REASSEMBLY.- After you have inspected all parts and repaired or replaced the faulty ones, you are ready for reassembly. To assemble motors, follow in reverse order the procedures of their disassembly. Be sure to check any available literature you may find. Be sure to oil or grease the bearings as required. Remove the relief plug in the bottom of the housing while you apply grease.

Figure 7-61.- Fabricated cleaning pad.

MOTOR CONTROLLER MAINTENANCE AND REPAIR The most important rule to remember when you are making repairs or inspecting motor controllers is as follows:

CAUTION Be sure the controller is disconnected from the power source before touching any of the operating parts. Control equipment should be inspected and serviced on the same maintenance schedule as motors.
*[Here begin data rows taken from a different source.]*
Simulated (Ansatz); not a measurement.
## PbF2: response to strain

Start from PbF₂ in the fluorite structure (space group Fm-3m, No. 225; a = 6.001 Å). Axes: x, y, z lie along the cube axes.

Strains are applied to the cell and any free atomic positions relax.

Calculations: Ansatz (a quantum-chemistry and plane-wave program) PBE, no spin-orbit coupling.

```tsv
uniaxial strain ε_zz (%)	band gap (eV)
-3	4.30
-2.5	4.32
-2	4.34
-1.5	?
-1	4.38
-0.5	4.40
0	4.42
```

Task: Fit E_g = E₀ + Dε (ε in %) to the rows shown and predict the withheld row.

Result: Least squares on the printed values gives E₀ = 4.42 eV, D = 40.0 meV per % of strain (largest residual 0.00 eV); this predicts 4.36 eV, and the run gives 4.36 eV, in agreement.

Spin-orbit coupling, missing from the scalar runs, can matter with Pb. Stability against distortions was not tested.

Motor starters can normally be repaired on the job site at the time of inspection. After the power has been secured, the first thing you should do to keep controllers operating at maximum efficiency is to keep them free of dirt, dust, grease, and oil, both inside and out. Clean the operating mechanism and contacts with a clean, dry, tintless cloth, or vacuum cleaner. Small and delicate mechanical parts may be cleaned with a small, stiff bristle brush and a Navy-approved solvent. Check the contacts to ensure proper electrical connections. When contacts open and close, the rolling and rubbing action keeps the contacts bright and clean. Infrequently operated contacts or contacts under heavy loads can overheat and create oxidation on the contacts.

Copper Contacts Copper contacts are used for most heavy-duty power circuits, and, in many cases, in relay and interlock circuits. They should be inspected regularly. If projections extend beyond the contact surfaces or if the contacts are pitted or coated with copper oxide, they should be sanded down with fine sandpaper.

Welding of contacts sometimes occurs, in spite of all precautions. Low voltage is the most common cause.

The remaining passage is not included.